# A College Waitlisting Model

May 4, 2014

Suppose a selective college wants $N_0$ students in their freshman class. How many students should they admit, and what's the distribution of the number of students they'll admit off the waitlist? Of course, you could just look for data from previous years, but in the fast-changing world of college admissions, data goes stale quickly. And honestly, I really enjoy simple probability models!

Suppose that each admitted student matriculates with some probability $p$, independently of all the other admits. The independence assumption sounds pretty reasonable to me--students each decide separately whether to matriculate, even if, admittedly, some of the random inputs to that decision are shared, like their experience on visit day. The equal matriculation probability assumption is definitely not true, as the top-ranked, stronger admits are less likely to matriculate than low-ranked, weaker admits at the margin, but the results we'll get with this assumption will be at least qualitatively right.

Thus, if the school admits $n$ students, $N \sim \text{Bin}(n, p)$ will matriculate, or roughly $\mathcal{N}(np, np(1-p))$. The school is going to end up admitting about $N_0/p$ students, so let's simplify a little bit by assuming that the variance $\sigma^2 = np(1-p)$ is roughly $N_0(1-p)$.

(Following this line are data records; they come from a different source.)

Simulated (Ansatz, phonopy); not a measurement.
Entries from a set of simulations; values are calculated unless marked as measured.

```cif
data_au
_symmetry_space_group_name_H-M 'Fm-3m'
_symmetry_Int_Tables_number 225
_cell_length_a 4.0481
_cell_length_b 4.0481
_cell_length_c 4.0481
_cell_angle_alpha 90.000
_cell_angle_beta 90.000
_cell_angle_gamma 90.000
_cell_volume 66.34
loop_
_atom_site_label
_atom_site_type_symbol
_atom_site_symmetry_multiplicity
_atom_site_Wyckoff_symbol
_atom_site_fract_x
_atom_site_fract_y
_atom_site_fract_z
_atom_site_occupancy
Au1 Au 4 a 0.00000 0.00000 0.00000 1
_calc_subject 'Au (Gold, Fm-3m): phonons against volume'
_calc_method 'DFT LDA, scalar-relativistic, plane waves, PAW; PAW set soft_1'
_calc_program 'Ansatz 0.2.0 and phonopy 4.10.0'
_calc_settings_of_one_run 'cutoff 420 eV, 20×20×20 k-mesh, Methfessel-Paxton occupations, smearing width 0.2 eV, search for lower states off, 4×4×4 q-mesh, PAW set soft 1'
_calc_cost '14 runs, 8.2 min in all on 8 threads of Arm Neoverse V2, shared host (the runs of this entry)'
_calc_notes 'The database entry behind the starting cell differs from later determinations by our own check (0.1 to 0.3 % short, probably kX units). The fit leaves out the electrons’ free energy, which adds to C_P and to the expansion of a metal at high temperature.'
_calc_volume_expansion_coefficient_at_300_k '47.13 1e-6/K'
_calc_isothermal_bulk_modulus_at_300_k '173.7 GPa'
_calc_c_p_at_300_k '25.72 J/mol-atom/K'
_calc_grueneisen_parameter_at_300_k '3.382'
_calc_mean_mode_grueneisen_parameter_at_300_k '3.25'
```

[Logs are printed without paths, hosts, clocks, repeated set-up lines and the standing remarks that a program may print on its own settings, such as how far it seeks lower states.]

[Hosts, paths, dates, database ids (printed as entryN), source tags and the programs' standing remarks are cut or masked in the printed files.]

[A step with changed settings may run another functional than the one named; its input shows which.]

Schools would rather admit too few students, filling up the remaining $N_0 - N$ slots with applicants on the waitlist. This is because the alternative, admitting too many students, requires them to scramble to find beds for the extra $N - N_0$ students. Therefore, let's suppose that the school's loss function is asymmetric: suppose a cost of 1 per student it needs to admit off the waitlist if too few students matriculate, and a cost of $K$ per extra student it needs to find a bed for if too many students matriculate. (Note that the cost of 1 is without loss of generality, since we can choose the units for the cost, and that we're thinking about $K$ as larger than 1).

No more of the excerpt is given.